He said the court confirmed in this case that dependency requires several criteria to be met including the actual receipt of material aid, not a promise of some undefined financial aid in the future.

Additionally, the court said it is required there is something more than solely emotional support such as financial or other form of material aid e.g. relying on the deceased for accommodation.

“Based on the above points, the claim made in this case by a grandchild against the estate of her maternal grandmother failed because there had been no actual material aid from the grandmother during her life,” Burgess said.

“The same conclusion was reached in the case of Re Estate Bohar; Bockos v Bohar [2021] NSWSC 1177. In this decision, it was held that the relationship of the aggrieved with their grandparent did not extend beyond that of a grandchild, and at no time was the grandchild even partly ‘dependent on’ the deceased.”

He continued that in a similar situation, step-grandchildren were held to be able to obtain rectification of a will where the evidence supported a conclusion that the willmaker had intended to benefit them but failed to do so due to the way the will had been drafted.

“This was even though historically the law assumed stepchildren did not fall within the generally accepted definition of children (see Estate of Grahame David Wright [2016] NSWSC 1779),” he said.

Burgess said the decision of Bowditch v NSW Trustee and Guardian [2012] NSWSC 275 summarises the general principles relevant in relation to any challenge against an estate by a grandchild. These include that generally a grandparent does not have a responsibility to make provision for a grandchild – that obligation rests on the parent of the grandchild – and that a grandchild, normally, should not be regarded as a natural object of the deceased's testamentary recognition.

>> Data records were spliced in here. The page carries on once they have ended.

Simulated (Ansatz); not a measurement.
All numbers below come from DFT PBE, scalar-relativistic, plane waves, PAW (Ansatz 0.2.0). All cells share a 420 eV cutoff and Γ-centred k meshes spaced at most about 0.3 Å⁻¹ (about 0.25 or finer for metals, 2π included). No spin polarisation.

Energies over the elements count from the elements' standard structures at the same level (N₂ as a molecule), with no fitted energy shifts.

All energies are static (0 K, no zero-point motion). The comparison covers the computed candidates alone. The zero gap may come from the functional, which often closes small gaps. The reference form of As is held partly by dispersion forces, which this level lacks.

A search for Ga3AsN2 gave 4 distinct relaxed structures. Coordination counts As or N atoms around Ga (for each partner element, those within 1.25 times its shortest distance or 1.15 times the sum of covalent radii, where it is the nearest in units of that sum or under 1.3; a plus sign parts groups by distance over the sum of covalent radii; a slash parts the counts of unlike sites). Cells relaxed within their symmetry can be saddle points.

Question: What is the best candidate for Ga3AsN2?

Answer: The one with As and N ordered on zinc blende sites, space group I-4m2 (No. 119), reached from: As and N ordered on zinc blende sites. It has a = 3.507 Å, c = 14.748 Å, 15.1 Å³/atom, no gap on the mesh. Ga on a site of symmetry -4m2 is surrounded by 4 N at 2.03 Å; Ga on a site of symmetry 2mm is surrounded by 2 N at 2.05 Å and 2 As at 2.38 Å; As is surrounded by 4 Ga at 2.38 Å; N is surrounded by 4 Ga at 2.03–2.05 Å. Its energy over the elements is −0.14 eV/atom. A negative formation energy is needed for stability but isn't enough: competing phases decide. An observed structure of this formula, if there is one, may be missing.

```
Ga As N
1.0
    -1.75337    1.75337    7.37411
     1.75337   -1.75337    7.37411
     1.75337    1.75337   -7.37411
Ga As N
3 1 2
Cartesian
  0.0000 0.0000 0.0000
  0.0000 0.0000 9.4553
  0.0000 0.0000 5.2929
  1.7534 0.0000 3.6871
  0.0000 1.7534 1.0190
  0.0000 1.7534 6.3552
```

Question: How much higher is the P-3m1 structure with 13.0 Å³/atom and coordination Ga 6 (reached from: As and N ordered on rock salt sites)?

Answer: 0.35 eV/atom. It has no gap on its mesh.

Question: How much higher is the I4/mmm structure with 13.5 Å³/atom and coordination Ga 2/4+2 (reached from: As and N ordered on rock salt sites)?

“Where a grandchild has lost their parents at an early age or taken in by the grandparent in circumstances where the grandparent becomes in loco parentis, these factors would, generally, give rise to a claim by a grandchild to be provided for out of the estate of the deceased grandparent,” he said.

“The fact that the grandchild resided with one or more grandparents is a significant factor. Even then, it should be demonstrated that the deceased had come to assume, for some significant time in the grandchild's life, a position more akin to that of a parent than a grandparent, with direct responsibility for the grandchild's support and welfare.”

The principles also stated that the mere fact of a family relationship between grandparent and grandchild does not establish any obligation to provide for the grandchild upon the death of the grandparent.

“Generosity by the grandparent to the grandchild, including contribution to the education of the child, does not convert the grandparental relationship into one of obligation to provide for the grandchild upon the death of the grandparent,” Burgess said.

“The fact that the deceased occasionally, or even frequently, made gifts to, or for, the benefit of the grandchild does not, in itself, make the grandchild wholly, or partially, dependent on the deceased and it is also relevant to consider what inheritance, or financial support, a grandchild might fairly expect from their parents.”

In a more recent decision in Curtis v Curtis [2023] NSWSC 1164 the court concluded that while every case will be decided on its own facts, dependency is a relatively low test and does not require “financial or other material assistance”.

“Even where the grandparent had not ever provided money or gifts, this did not necessarily prevent the court from concluding partial dependency existed,” Burgess said.

“This therefore justified a trial decision to allocate 20 per cent of the proceeds of the sale of a house, being the deceased estate’s only substantial asset, to each of the two children of a son that had predeceased his father.”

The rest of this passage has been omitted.